[libre-riscv-dev] KCP53000B micro-architecture thoughts

Fri May 31 23:34:20 BST 2019

On Fri, May 31, 2019 at 5:38 AM Luke Kenneth Casson Leighton
<lkcl at lkcl.net> wrote:
>  so the insight that's confusing - and worth emphasising - is that by
> using a FunctionUnit to perform the "alteration" of the flags (even if
> those flags are major, serious "state" from CSRs), the Dependency
> Matrix that "tracks" that FunctionUnit looks after the
> setting/alteration
>
>  such that, once set/altered, *copies* (read-only copies) of that
> state (CSR) may safely be made in, for example, latches, that are used
> in various other places.

Yep, I came to that conclusion too.  Additionally, especially when
day-dreaming about the 6502 refit, I also came to the conclusion that
nothing forbade the use of a dependency matrix (or its equivalent) to
protect individual sub-fields within a single register either.  E.g.,
on the 6502, nearly all instructions have a write dependency on the
flags register, but very few have read dependencies.  Those that DO,
however, often only care about specific flags.  For example, ADC and
SBC care only about the carry flag, not zero, overflow, or negative.
So, it makes sense to me to reflect that in the design of the
dependency matrix where it makes sense to.

>  so for example if the LD/ST Unit has some sort of "global state"
> which is affected by a CSR (the virtual memory section, involving
> ASIDs for example), which it could well have if it has been designed
> in a particular way, and you fail to take that into account in the L2
> cache or something, then yes, things will go horribly wrong.

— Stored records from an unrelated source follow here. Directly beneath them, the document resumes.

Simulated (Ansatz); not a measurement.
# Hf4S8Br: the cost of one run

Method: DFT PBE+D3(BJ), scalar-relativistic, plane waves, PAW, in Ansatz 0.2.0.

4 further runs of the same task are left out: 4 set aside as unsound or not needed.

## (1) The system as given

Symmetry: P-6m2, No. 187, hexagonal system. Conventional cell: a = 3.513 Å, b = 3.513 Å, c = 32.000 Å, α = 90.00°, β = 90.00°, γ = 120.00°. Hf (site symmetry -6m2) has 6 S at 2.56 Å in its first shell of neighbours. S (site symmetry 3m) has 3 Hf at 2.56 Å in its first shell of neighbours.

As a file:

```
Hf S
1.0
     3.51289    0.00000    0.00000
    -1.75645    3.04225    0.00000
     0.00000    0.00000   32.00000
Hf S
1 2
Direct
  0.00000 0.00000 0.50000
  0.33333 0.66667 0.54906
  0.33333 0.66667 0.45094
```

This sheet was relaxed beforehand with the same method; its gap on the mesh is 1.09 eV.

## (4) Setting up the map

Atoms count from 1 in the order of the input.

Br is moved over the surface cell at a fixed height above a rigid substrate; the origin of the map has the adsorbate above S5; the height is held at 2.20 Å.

Perhaps this is an application of shadowing.  I've been putting more
thought into the use of shadow flags to impede instruction issue, and
I've found even in my simplistic approach there are still times when
shadowing is preferable to discarding (e.g., when loading or storing
to side-effecting I/O devices).

I think I have a good enough understanding now to attempt to build a
very simple and crude model of the 53000B.  Basically, I'm thinking of
implementing only enough logic to implement the following program:

ADDI x1,x0,'H'
ADDI x2,x0,HIGHBYTE_IO_SIATERM  ; SIA address for the user's serial terminal
SLLI x2,x2,56
SB   x1, SIA_TX(x2)
ADDI x1,x0,'e'
SB   x1, SIA_TX(x2)
...
JAL  x0,*   ; deadlock

and so on to print out "Hello world".  I figure if I can get four CPU
instructions (ADDI, SB, SLLI, and JAL), this is a good indicator that
the bulk of the work in the processor implementation is basically
done, and the rest of the behavior is filling in the gaps.

The SIA TX buffer is smart enough to defer acknowledgement of the bus
until it's ready to accept data, so no need to poll the transmitter to
see if it's ready.  Thus, the above code will work at 110 baud and
115200 baud without any changes.

-- 
Samuel A. Falvo II